Gunnar asks Njal how to get Unna’s goods, and Njal advises him to trick Hrut into summoning himself to the Thing where the suit would be tried. There Gunnar challenges Hrut to single combat, but Hauskuld makes Hrut pay the money. There is much ill feeling.
Gunnar and Kolskegg go sea roving and come back with many goods. They ride to the Thing, and there Gunnar sees Hallgerda and asks for her. Njal foretells ill from this but goes to the wedding.
At the wedding Thrain Sigfusson puts away his shrewish wife and asks for Thorgerda, Hallgerda’s daughter. So there are two weddings.
Each year Gunnar and Njal have feasts for friendship’s sake. Njal has it the year Bergthora insults Hallgerda and Hallgerda asks Gunnar to avenge her. Gunnar refuses and takes her home. Then Hallgerda has Bergthora’s thrall killed. Gunnar pays atonement to Njal. Bergthora retaliates, and Njal pays for that death. The women urge their men on until Njal’s sons are involved, but Gunnar and Njal keep their friendship.
When Otkell Skarfsson tricks Gunnar into buying a deceitful thrall, Hallgerda sends him to burn Otkell’s storehouse. Gunnar offers atonement but refuses Otkell friendship. Then Otkell hurts Gunnar, and Gunnar kills Otkell. This is the beginning of Gunnar’s slayings. Njal warns him not to kill more than one man in the same stock or he will invite his death.

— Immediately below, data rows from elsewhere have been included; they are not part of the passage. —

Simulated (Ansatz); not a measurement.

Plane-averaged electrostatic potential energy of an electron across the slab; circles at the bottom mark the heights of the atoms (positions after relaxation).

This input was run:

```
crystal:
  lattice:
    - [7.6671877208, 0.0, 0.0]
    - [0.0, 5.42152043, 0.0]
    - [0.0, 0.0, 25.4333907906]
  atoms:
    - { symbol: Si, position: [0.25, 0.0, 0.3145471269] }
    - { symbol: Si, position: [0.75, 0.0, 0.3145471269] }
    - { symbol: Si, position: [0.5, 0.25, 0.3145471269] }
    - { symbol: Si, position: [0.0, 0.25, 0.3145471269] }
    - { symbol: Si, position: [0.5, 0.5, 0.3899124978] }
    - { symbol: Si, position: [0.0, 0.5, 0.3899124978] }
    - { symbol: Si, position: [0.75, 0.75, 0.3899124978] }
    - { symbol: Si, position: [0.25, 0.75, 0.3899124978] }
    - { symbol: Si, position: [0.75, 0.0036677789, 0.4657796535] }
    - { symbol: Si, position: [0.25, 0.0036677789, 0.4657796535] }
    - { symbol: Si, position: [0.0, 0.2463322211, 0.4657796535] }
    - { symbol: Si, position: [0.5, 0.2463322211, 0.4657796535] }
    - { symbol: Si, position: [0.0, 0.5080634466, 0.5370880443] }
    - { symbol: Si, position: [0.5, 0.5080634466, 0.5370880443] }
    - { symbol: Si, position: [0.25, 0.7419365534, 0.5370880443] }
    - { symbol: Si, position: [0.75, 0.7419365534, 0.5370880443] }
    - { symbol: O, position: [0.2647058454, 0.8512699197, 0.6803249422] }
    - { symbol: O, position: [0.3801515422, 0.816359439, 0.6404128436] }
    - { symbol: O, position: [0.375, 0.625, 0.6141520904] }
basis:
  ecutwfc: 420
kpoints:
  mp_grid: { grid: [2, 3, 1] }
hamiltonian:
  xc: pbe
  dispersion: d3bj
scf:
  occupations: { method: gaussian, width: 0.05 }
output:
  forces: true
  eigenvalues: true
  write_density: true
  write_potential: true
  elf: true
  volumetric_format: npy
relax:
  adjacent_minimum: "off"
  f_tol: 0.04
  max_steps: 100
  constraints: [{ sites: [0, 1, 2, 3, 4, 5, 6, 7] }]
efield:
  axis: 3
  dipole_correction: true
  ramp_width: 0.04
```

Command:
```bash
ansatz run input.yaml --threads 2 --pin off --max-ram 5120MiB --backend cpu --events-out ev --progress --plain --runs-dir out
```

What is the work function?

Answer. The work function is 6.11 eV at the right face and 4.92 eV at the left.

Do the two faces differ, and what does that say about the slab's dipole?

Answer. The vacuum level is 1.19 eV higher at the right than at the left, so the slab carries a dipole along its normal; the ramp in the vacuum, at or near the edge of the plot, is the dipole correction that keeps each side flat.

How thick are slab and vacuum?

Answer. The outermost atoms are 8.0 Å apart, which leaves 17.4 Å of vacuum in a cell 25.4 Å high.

Then Starkad, son of Bork the Waxy-toothed Blade, challenges Gunnar to a horse fight. Thorgeir Otkellsson is hurt and wants revenge against Gunnar. Starkad, his son Thorgeir, and Thorgeir Otkellsson try to ambush Gunnar, and Thorgeir Otkellsson is killed. This is the second man slain in the same stock. Thorgeir Starkadsson swears vengeance. At the Thing the atonement is that Gunnar and Kolskegg are to go away within three years or be slain by the kinsmen of those they killed.
They make plans to go abroad, but as they ride away, Gunnar’s horse throws him with his face turned toward home. When he decides not to go, Kolskegg goes alone. Gunnar is outlawed. Njal warns him that Geir the Priest is getting up a band to slay him, and Gunnar asks Njal to see after his son Hogni.
When Geir the Priest and his men come to Gunnar’s house, they kill his hound Sam. Sam howls loudly before he dies, so that Gunnar is prepared. Gunnar puts up a long fight and kills two men and wounds sixteen before his enemies pull the roof off his house to get at him.
They build a cairn over Gunnar. Skarphedinn Njalsson and Hogni Gunnarsson see the cairn open, and Gunnar with a merry face sings a song before the cairn closes again. Then Skarphedinn and Hogni kill Starkad and Thorgeir Starkadsson and avenge Gunnar.
Njal’s sons then go abroad, and wrongs pile up between them and Thrain Sigfusson in the Orkneys. Kari Solmundsson is with them. When they come back, Skarphedinn kills Thrain. Kettle of the Mark is Thrain’s brother but Njal’s son-in-law, and so Kettle and Njal make atonement. Njal takes Hauskuld Thrainsson as his foster son. Kari asks for and gets Njal’s daughter Helge to wife. Then Flosi Thordsson becomes involved in the feud. He is tall and bold.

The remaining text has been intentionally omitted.